Manila clams are a small species of clams that grow both in the wild and on farms in the Pacific Northwest. They are not a native species, but arrived aboard ships in the 1930s.
Aside from cockles, Manila clams are about the smallest of commonly eaten shellfish, at just 1 to 1-1/2 inches in diameter. Each clam is really just a single bite. They are fantastic as an appetizer in a broth of their own juices, white wine and garlic sopped up with crusty bread. They also work well in pasta dishes and seafood stews, or even as a pizza topping. They are an especially good match for garlic and spicy tomato sauces.

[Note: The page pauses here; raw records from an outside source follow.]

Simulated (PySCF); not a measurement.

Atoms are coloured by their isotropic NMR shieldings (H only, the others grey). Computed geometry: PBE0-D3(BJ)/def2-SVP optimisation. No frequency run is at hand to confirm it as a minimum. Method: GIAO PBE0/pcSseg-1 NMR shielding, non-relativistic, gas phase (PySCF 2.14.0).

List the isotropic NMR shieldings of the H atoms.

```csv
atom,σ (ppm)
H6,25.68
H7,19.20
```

Before they are used, live Manila clams should be placed in a large bowl of clear ice water for an hour. This will allow them to release any sand or grit that is inside their shells. Because they are so small, Manila clams cook very quickly in or over simmering liquid such as stock or wine; as soon as they open they are ready to eat. They can also be quickly grilled over alder or cedar for a lightly smokey flavor and then served with drawn butter. Like many shellfish, they become rubbery if overcooked.
Manila clams sport deep, wide bars of color on a finely ridged shell that make them distinctive.
Selecting and Buying
Preparation and Use
Manila clams can be steamed, eaten on the halfshell, or be used in soups and pastas.